Sunday, February 20, 2011

Book #7: "Enchantment"

"Enchantment" by Orson Scott Card is a modern day take on the "Sleeping Beauty" fairy tale. It draws on the oldest renditions of the fairy tales we know, mainly the stories from Russia. The main character Ivan was raised in Russia, to a Jewish mother and scholarly father who move to America in the mid eighties. Before they are able to fly to America, however, they stay at an idyllic farm where young Ivan finds a beautiful woman asleep in the middle of the forest.
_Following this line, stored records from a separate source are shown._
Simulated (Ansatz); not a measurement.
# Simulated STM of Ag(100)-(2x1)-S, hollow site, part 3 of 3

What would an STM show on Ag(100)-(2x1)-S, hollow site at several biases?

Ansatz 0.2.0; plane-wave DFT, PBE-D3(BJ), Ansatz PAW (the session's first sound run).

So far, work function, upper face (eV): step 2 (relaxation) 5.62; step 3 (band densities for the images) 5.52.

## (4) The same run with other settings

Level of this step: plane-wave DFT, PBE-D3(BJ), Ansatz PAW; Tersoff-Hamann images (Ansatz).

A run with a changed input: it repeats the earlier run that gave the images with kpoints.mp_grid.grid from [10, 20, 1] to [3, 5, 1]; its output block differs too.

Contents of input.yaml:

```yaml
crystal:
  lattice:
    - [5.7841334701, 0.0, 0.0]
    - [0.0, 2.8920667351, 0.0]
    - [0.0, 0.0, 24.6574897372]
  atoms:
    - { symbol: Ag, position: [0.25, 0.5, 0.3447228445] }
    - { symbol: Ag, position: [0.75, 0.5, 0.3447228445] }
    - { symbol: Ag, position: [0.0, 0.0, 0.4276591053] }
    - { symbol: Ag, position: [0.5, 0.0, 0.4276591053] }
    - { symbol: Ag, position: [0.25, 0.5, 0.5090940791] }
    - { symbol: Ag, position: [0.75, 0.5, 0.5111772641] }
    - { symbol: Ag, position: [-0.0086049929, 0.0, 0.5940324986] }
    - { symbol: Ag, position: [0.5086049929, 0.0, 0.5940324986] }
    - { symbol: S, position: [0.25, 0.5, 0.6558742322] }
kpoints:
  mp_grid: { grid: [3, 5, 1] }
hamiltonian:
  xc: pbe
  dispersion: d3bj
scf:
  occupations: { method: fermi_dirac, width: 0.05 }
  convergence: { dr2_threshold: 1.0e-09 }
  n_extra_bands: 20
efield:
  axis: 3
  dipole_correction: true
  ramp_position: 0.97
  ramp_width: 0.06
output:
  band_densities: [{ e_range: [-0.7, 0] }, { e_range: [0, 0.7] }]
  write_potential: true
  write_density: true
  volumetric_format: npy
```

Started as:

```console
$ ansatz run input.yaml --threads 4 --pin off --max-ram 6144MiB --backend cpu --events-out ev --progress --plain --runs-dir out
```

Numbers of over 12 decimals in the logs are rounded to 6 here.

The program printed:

Over the years, Ivan never forgers the woman, even when he's engaged to a young Jewish woman. He travels back to Russia to work on his dissertation which, interestingly enough, is about the root of where our modern day fairy tales come from. On a whim, he travels to the same farm where he stayed as a boy and on a run one day, he finds the same beautiful woman asleep in the forest.

He can't resist defeating the Bear that guards the woman and kissing her. Once he does, however, he's transported back to her time; sometime in the 900's AD. And the fairy tale begins to get dangerous as he and the Princess Katarina must fight the ultimate wicked witch: Baba Yaga.

This is the first Orson Scott Card book I've read, and I love the modern day magic aspect of the book, how magic can sometimes be around the corner. We'll see it if we're only looking for it. I loved the book from the first chapter, but felt it bogged down when Ivan was in Katerina's time. Ivan, being a modern day man, has no idea how to fight with a sword. Though he was an athlete his body wasn't developed with huge muscles like men in her time. His obvious lack of knowledge about the simplest manners and customs and the fact that he had no qualms about wrapping a woman's garment around himself to hide his nakedness at one point. All these things make Ivan seem to be weak and stupid by the standards of her time. And Katerina had no problem making him know it.

But when they travel to Ivan's time, it's Katerina's turn to be wide eyed and unsure, thus making her less the shrew she had been in her own time and more sympathetic to how Ivan must've felt. It was at this point that the story became interesting once again and I simply had to finish it.

I give the book a solid four stars. It's a creative take on classic fairy tales and an enjoyable read that I could simply curl up with. I really appreciated how Card was realistic with how a modern man would be perceived out of his own time, the things he'd have to deal with and the questions he'd have. The romance between Ivan and Katerina was developed slowly and deftly, and sometimes that can annoy me, but Card did it very well.

I'm not sure what I'll read next, but I think it will likely be something pretty mindless before tackling something like Austen or Frank Herbert.